It just might be the bargain of a lifetime. For five dollars, you can take a Trip to Hell.
The Trip to Hell is an annual Halloween event sponsored by 200 to 300 teenage volunteers affiliated with the Church of the North Coast in Lorain. Money raised from Trip-goers is used to fund the Church's youth program.
Not your average scary romp, the Trip to Hell depicts scenes of real-life hellish situations.
"We have a suicide scene, a drug deal scene, an abortion scene," Denise Childers, a volunteer who works on the Trip to Hell every year, said. "The teenagers we work with live this stuff every day. The whole point and purpose of this is to show people that there are other ways, it doesn't have to be like this."
If you decide to take a Trip to Hell, you will be led by a Grim Reaper through a "haunted" forest. "Of course, there's some stuff that's just meant to scare you, people in masks and stuff, but then it's like a mini play," Childers said. People on the Trip meet characters and follow them through hellish realities.

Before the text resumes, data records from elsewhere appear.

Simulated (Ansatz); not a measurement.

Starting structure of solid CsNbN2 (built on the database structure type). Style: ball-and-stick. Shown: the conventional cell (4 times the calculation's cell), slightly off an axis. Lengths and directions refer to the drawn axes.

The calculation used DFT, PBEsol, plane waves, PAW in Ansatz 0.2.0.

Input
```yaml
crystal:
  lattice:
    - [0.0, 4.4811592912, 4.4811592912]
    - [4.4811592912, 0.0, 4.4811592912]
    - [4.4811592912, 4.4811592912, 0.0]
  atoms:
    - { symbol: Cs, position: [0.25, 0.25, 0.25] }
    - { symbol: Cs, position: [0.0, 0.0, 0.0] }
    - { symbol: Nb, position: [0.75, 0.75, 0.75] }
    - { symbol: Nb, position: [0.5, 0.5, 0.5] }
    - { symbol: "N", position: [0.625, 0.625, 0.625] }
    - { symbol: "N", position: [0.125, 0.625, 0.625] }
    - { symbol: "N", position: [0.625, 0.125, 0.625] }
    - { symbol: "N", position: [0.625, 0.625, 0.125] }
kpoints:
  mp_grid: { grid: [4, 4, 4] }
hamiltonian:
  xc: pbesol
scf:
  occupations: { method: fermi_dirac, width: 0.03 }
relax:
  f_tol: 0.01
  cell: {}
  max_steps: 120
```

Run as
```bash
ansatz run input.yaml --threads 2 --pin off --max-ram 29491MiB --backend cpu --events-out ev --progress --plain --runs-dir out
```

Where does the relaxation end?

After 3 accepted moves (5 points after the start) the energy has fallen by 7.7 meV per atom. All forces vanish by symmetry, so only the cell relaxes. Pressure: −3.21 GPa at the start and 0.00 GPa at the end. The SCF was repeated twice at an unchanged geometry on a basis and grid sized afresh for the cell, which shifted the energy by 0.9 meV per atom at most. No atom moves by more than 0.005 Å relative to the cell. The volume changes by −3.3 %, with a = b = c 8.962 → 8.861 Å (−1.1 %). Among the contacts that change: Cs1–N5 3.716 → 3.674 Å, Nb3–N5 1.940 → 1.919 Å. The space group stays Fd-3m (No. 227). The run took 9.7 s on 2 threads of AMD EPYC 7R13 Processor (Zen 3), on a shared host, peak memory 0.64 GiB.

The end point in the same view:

"We don't beat them up; it's not like they make these choices and then we show them getting beaten in hell," Childers said of the character depiction. "We just show the difficulties and hardships that these kinds of actions can cause."
At the end of the Trip a volunteer addresses participants, saying that people can make different choices. Then participants go one by one into a room, where they must choose a door out of which to exit. One door says Heaven, "if you know you're going to Heaven; there's a door that says Hell if you think you're going to hell and you really don't care and there's a door with a question mark on it, for people who aren't sure and maybe they want to pray or to talk to someone."
Childers also said that the Trip to Hell has had a great impact on people who go through it. "A lot of people's lives are changed," she said.
You can take a Trip to Hell tonight, from the time it gets dark until 1 a.m. Cost of admission is five dollars, and the Trip is located on Yaeger road just off Route 58.